Daily Comic Book Mission #019: ROM Spaceknight #1
ROM Spaceknight #1 (December 1979), published by Marvel Comics, is titled "Arrival!" A fantastic space robot crash lands on Earth and starts to shoot people with a red "Energy Analyzer" to determine who is human, and who is an evil alien wraith! The humans are none too happy about this, however. Includes an exciting backstory on where ROM came from!
Daily Comic Book Mission #019 Transcription
Alright, gather round and prepare to accept your daily comic book mission from ComicBook.beer. The greatest website in the universe, combining comic books and beer and giant robots and laser beams.
All of these things are great, and so are the 1970s, which is why I'm taking it back to 1979 for today's mission, today's mandatory suggestion that you go out and get yourself a copy of Rom Space Knight issue number one from December of 1979. You know, if people were smart, which they're not, they would have just stopped time that month and just like just stopped it right there. I mean, yeah, the eighties were awesome, but like you could have just quit it. 1979 was like the peak of human civilization when you really get down to it.

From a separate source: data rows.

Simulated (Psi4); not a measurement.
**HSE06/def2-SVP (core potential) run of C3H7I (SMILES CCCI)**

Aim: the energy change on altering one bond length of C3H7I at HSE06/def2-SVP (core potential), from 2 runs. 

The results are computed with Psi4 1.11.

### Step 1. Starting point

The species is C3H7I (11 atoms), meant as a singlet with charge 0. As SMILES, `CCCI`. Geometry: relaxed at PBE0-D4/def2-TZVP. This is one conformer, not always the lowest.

Alright, maybe like 1982 if you want to take into account, you know some 80s music and Atari games and whatnot, but definitely need to stop civilization from evolving past woodgrain and into the internet era. So the internet is bad, woodgrain is good, and ROM Spaceknight is also good and I've been pretty excited about this whole era of Marvel comics. 1979, because I'm putting together a larger podcast on Shogun Warriors, which also started in 1979. And ROM and Shogun Warriors are kind of similar in one respect. They're both based on toys. I didn't realize ROM was based on a toy, but sure enough, there's a Parker Brothers toy or action figure, and they built the comic book around it. And Shogun Warriors, same thing, they built the comic book around Shogun Warriors except it didn't last that long which is incredible because I think Shogun Warriors is the better series but ROM went on for quite some time and you can get uh some omnibuses of the ROM comics if you don't want to go out and hunt down the actual issues though they are not expensive. I picked up a stack of ROM comic books and if you look on the website you'll notice that the first one, the issue number one here that I'm talking about is a uh...
It's like, guess a modern reprint. I didn't even realize I bought this. It's the facsimile edition. It's a hard word to say sometimes. Facsimile edition, which I believe was released in 2023. Looks like Marvel got the ROM license from, I think, Hasbro at this point. Originally, it must have been Parker Brothers. And uh, so this is my first facsimile edition comic book that I bought by mistake. I really should have looked closer, but I was so excited about picking up all these old ROM issues.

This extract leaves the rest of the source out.